MPEG-4 Tools

Last update : September 16, 2013

To create and modify MPEG-4 Multimedia files, you need different MPEG-4 tools, e.g. an encoder, a multiplexer and a packager :

MPEG-4 Tools : Video encoder

x264  (Wikipedia) is a free software library (libx264) and application (x264.exe) for encoding video streams into the H.264/MPEG-4 AVC format, and is released under the terms of the GNU GPL. X264 provides best-in-class performance, compression, and features, gives the best quality and has the most advanced psychovisual optimizations. A comparison with other H264 codecs is available at the MSU Graphics & Media Lab (Video Group) of Lomonosov Moscow State University. The leader in this comparison for software encoders is x264, followed by MainConcept, DivX H.264 and Elecard.

X264.exe is a command line tool. A typical command to enter in the Command Prompt Window looks as follows :

x264.exe --crf 18 --ref 3 --bframes 2 --subme 3 --keyint 100 --sar 1:1 --output %1.mkv %1
pause

All available parameters can be listed with the command x264 –fullhelp. The purpose and use of all x264 settings is also explained on the MeWiki website.

The fourcc code of the X264 codec is X264.

MPEG-4 Tools : Multiplexer

To encode videos, x264 is not sufficient. Audio, subtitles and metadata should be added, and all these data need to be multiplexed. Therefore other tools are needed. FFmpeg is one of these tools. FFmpeg is a free software project that produces libraries and programs for handling multimedia data. It includes libavcodec, the leading audio/video codec library and libavformat, an audio/video container mux and demux library. FFmpeg is published under the GNU Lesser General Public License 2.1+ or GNU General Public License 2+, depending on which options are enabled. The ffmpeg component is a command-line tool to convert one video file format to another. X264 is added as an external library to FFmpeg. Zeranoe has great static builds of FFmpeg for Windows with libx264 included. Other useful external libraries are the Fraunhofer AAC library for AAC encoding and the LAME library for MP3 encoding.

A very comprehensive documentation about ffmpeg , the libraries, utilities and tools is available at the FFmpeg website.

MPEG-4 Tools : Packager

A third command-line tool performing some manipulations on ISO media files like mp4 is MP4Box, the multimedia packager from GPAC (Project on Advanced Content). Dynamic Adaptive Streaming over HTTP (DASH) is one example. GPAC officially started as an open-source project in 2003 with the initial goal to develop from scratch, in ANSI C, clean software compliant to the MPEG-4 Systems standard, a small and flexible alternative to the MPEG-4 reference software. The GPAC framework is being developed at École nationale supérieure des télécommunications (ENST) as part of research work on digital media. A general documentation about MP4Box is available at the GPAC website.

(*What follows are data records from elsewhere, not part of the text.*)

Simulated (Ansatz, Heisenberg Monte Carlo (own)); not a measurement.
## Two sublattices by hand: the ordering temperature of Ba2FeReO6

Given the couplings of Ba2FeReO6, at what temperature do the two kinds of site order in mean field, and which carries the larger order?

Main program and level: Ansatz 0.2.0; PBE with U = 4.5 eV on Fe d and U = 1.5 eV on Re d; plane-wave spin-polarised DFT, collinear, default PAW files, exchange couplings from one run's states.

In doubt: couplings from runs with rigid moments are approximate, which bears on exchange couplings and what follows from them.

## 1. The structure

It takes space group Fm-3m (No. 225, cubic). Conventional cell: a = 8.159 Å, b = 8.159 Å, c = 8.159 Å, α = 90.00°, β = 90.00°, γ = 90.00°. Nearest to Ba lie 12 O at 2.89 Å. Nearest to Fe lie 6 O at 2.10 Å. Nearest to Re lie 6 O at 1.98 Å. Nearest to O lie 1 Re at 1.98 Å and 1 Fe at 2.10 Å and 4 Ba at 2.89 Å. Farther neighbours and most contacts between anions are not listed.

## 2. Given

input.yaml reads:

MP4Box is a command-line tool, the following GUI’s are available :

  • MeGUI, by several authors (version 2356, released on June 8, 2013)
  • My MP4Box GUI, by Matthew Bodin (version 0.6.0.6, released on January 4, 2013)
  • Java MP4Box Gui, by Rune André Liland (version 1.7, released on May 18, 2013)
  • Yamb, by kurtnoise version 2.1.0.0 beta 2, released on June 29, 2009)

The following list provides links to additional posts about MPEG-4 tools :

MPEG-4 containers : mp4, m4a, m4p, m4v

Last update : September 16, 2013

To play H264 encoded movies, the encoded video and audio files must be packaged in a specific type of container following the MPEG-4 Part 12 specification. Stream packaging, also known as muxing, is the procedure to combine multiple elements that enable control of the distribution delivery process into a single multiplexed media file.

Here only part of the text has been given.